What is a flag pattern?
Flag patterns are quite rare, yet powerful candlestick patterns.
They form in the shape of a flag… surprised?
They appear after a large move (just like pennants) but consolidate in a range sideways in forex trading.
Unlike pennants which consolidate higher, or lower.
These are really easy to spot and just as powerful to trade.
We have highlighted the flag pattern in yellow. As you can see the market has violently moved upwards before consolidating really quickly and shortly after the move. We want to see equal highs at the top as well as equal lows, this helps establish the range clearly.
The idea of the pattern is to trade in between this range and then breakout higher. It is one of the most powerful chart patterns you can spot.
How to trade flag patterns
Step 1: Identify the flag pattern
We can do this really easily by finding a sharp movement upwards followed by a swift consolidation period.
Step 2: Identify the support and resistance levels
This is where our rules on support and resistance levels vary a touch in the flag pattern. The aim here is to ensure the resistance is on the best-closed price (most recent) and near/or on other closes.
Secondly, with the support we want that to be on the lowest close, going forward with touch as many other closes as possible.

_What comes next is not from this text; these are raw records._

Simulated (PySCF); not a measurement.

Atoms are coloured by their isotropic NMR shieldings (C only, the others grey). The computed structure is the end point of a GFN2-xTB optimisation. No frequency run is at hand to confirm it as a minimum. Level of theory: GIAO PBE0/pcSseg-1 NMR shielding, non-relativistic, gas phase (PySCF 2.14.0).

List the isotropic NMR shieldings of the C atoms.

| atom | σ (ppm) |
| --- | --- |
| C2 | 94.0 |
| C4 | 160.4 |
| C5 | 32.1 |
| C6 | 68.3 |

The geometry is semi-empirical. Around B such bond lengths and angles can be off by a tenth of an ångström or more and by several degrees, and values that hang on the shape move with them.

In this example above we switch to the Line graph to ensure we capture the best possible levels during the flag pattern.
Switching back to the candlestick view validates the accuracy for the flag pattern.
Step 3: Wait for breakout candle to reveal itself.
Once we have identified a potential flag pattern, you must wait for it to be validated. This is achieved by a breakout candlestick.
In the image above you can see the selected candlestick has marginally, but successfully broken out of the flag pattern range.
Step 4: Open the trade based on execution rules.
You want to put your entry level slightly higher than the breakout candlestick’s high (1-3 pips) and the stop loss at the breakout candlestick’s low.
As you can see the entry candle triggered the entry level as expected.
Step 5: Enter the Take Profit level
Now, to do this you must look at the volatility candle, the candlestick that pushed the market higher quickly and before the consolidation period. We can use this as a reference to produce an accurate minimum trading breakout range. This is the exact same process as the wedge and pennant Take Profit levels.
As you can see in this example, the expected move was at least 227 pips, which worked out. Over the last few pages, we hope you can understand that these pattern breakout ranges and actual breakouts are not luck.